Feedly is a bit 'graphic artist' and is full of space between items. There is a 'list' view that seems to work in the FF plugin but I always get the 'magazine' view in the Android app and they seem very keen to put great big photos everywhere. The Google Reader had wonderfully sparse and simple layout and I miss it already, even though it's not dead yet.
Feedly is very nice - better than Reader. Just downloaded it when I read the comments here on my Android - much better in that it opens links directly inside Feedly - no need to navigate back and forth between browser and Reader.
Feedly is definitely a drop-in replacement - it grabbed all my feeds from Reader instantly. I installed it, told it I was a Reader user, and instantly all my feeds were there. Seems to load material faster than Reader as well. Kind of glad this happened - otherwise I wouldn't have found a better reader.

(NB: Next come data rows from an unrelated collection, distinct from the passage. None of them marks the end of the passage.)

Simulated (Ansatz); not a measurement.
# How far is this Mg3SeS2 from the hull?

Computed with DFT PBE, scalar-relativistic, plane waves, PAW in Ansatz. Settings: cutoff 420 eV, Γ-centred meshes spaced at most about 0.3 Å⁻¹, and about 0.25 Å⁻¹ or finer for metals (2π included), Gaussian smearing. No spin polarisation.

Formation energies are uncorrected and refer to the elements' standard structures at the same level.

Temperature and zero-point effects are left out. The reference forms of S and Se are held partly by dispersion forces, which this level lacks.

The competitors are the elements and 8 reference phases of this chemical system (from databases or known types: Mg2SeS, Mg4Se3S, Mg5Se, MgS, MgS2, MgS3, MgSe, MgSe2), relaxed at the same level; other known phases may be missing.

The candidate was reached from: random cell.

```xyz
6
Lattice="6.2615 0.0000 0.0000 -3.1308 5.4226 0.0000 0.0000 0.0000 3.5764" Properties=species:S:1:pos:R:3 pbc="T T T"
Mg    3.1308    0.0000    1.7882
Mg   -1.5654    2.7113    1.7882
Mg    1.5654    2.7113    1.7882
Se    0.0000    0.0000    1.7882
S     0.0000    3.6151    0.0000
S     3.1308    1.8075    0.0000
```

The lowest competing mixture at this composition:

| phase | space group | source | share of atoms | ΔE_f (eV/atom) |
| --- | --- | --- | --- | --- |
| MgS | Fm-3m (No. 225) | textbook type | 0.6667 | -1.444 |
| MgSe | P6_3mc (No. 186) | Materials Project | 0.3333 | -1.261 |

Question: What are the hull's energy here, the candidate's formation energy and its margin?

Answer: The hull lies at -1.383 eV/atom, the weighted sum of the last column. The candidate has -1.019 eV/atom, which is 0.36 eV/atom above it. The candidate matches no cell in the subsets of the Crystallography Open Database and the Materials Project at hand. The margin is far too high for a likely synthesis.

Nooooooooooooooooooooooooooooooooooooooooooooooooooooooooooooooooooooooooooooooooooooooooooooooooooooooooooooooooooooooooooooooooooooooooooooooooooooooooooooooooooooooooooooooooooooooooooooooooooooooooooooooooooooooooooooooooooooooooooooooooooooooooooooooooooooooooooooooooooooooooooooooooooooooooooooooooooooooooooooooooooooooooooooooooooooooooooooooooooooooooooooooooooooooooooooooooooooooooooooooooooooooooooooooooooooooooooooooooooooooooooooooooooooooooooooooooooooooooooooooooooooooooooooooooooooooooooooooooooooooooooooooooooooooooooooooooooooooooooooooooooooooooooooooooooooooooooooooooooooooooooooooooooooooooooooooooo!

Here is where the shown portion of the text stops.